Abstract

Tunnel boring projects are both expensive and operationally challenging. Identifying risk factors of operational breakdown (e.g., logistic or material breakdown) from historical data can help mitigate them on future worksite by promoting more optimal choices of engineering. We were tasked to test various candidate hypotheses for explaining the rate and origin of material breakdowns on a tunnel boring project. We performed the analysis in Python (Pyspark) in a Big Data environment (Hadoop/Spark/Zeppelin). The analysis revealed in particular that the ontology programmed in the worksite supervision software did not reflect what was actually happening on site, and suggested several ways to improve both the supervision software and the hardware.

Context

During my time as a data scientist consultant at Bouygues Travaux Publics, I was paired with a civil engineer and tasked to find new ways of using data to optimize civil work projects.
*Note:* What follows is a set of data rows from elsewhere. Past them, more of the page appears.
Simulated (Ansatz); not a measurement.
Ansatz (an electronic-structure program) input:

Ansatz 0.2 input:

Tunnel boring machines are impressive feat of engineering used to excavate tunnels with cross-section diameters that can range from one meter up to 17 meters. They have been a major tool for the development of modern underground transportation in urban areas (see for example the Tuen Mun–Chek Lap Kok Link road project).

Tunnel boring machines are very complex to operate and depends on several components working together flawlessly. Tunnel boring worksite are at a standstill almost 30% of the time of a project: the sources of operation suspension are many folds: material (i.e., mechanical pieces failure), logistic (e.g., voussoir delivery), and human (e.g., shift change).

One day delay on a typical project can cost up to 50k euros, hence even a small gain in operational efficiency is high stake.

The project

One obvious source of operation breakdown is material breakdown. Material breakdowns are logged in the shift report software by the worksite team, who is asked to to classify thems using an established ontology.

We chose to focus on a worksite where a high number of breakdowns had been reported: they all allegedly involved failure of the same mechanical component, at a higher frequency than expected from experience on similar projects.

Our questions were:

Do shift report logs confirm the implication of the component in the breakdown ?
Is the topography of the project responsible for an increase risk of failure of the component ?
How much delay was caused by this failure ?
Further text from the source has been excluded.